Week 3 was all about helping the startups define their value propositions, their brands and sharpen their pitch stories. And when you’ve worked within agencies for 19 years, whether an ad agency, digital agency, or a not-an-agency type agency, for better-or-worse you become trained to work a certain way. A way that starts to feel very normal and becomes hard to break. Until you work with start-ups. Then, even the most “we’re-so-collaborative-and-agile” types will need to rethink how work is done.

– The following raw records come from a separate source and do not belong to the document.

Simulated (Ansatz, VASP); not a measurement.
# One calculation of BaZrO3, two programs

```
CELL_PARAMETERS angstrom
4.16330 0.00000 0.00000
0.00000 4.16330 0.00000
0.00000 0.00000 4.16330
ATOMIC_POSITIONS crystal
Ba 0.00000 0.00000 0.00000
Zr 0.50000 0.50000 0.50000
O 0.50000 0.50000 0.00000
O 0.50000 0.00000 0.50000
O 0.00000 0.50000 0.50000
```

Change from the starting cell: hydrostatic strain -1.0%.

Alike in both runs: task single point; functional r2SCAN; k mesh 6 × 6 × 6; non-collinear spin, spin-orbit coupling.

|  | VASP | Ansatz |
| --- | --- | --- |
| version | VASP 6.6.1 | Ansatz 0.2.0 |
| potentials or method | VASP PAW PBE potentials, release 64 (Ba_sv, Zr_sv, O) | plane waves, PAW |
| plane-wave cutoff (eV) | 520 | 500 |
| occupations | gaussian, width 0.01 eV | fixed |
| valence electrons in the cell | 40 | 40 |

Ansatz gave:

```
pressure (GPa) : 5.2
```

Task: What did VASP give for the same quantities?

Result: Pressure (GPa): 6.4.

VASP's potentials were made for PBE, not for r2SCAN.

It was pretty much the opposite of working on a pitch.

Here’s how:

  1. Be comfortable with your own thinking. In pitches, we discuss, debate, stew, simmer, gather, discuss, debate and ultimately improve thinking as a group until we get there. And that process is proven and works. But the start-up team is too lean and time is too valuable. You will not, and cannot, spend hours with 7 agency peers from multiple disciplines writing, then rewriting again and again, the perfect headline/positioning statement/strategic idea.
  2. Be comfortable without the polish. There are no designers to make your strategic documents look amazing, your thinking needs to shine.
  3. A worksession is really, truly a worksession. It’s not a room peppered with insights and learnings carefully leading the client to a specific direction that you hope they love. It’s really about rolling-up-sleeves, sharing, listening, editing and evolving.
  4. Working with the top gets you there faster. This is obvious, and all agencies attempt to swim upstream and avoid layers of interpretation. But working with the top makes it easier and faster to define clear problems and improve thinking.
  5. Things will change the minute they have a new business meeting with a new audience that goes well. Their business is not yet defined, and the definition comes through action. It’s important to be comfortable shifting audiences, emphasis, even business models.
  6. Build for today’s reality and tomorrow’s possibilities. The majority of companies we work with as agencies are well-established in their categories, or looking to agencies to help re-establish them now. A start-up is making its way based on a set of features and benefits today, and a pipe-line of more that will change it’s course. It’s difficult to define a POV and position that is specific for today but flexible for what will change later today.
  7. There isn’t much room for theory or strategy documents. The teams need strategy and thinking they can apply immediately. It’s humbling to look at frameworks you’ve used regularly and see they are pretty damn meaningless to a team of people building and hustling a new software platform.

That said, there are some things that won’t ever change:

  • Storytelling reigns. Everyone needs help framing a clear, compelling story with a strong POV, with drama and tension around the problem they are solving in the world.
  • Insights drive great strategy and story. Insights from culture, category, company and consumer still form the foundation of a good story and POV. You just have a helluva lot less time to mine them.
  • Confidence. Both clients and startups need confidence they are making the most-right decision possible today. You need to have it and convey it. Without your partners and designers at your back.

The ultimate test of our usefulness comes at Demo Day in late October, where we see their stories and pitches in action. I’m optimistic. And refreshed by the reminder of what can be achieved by small, tight teams.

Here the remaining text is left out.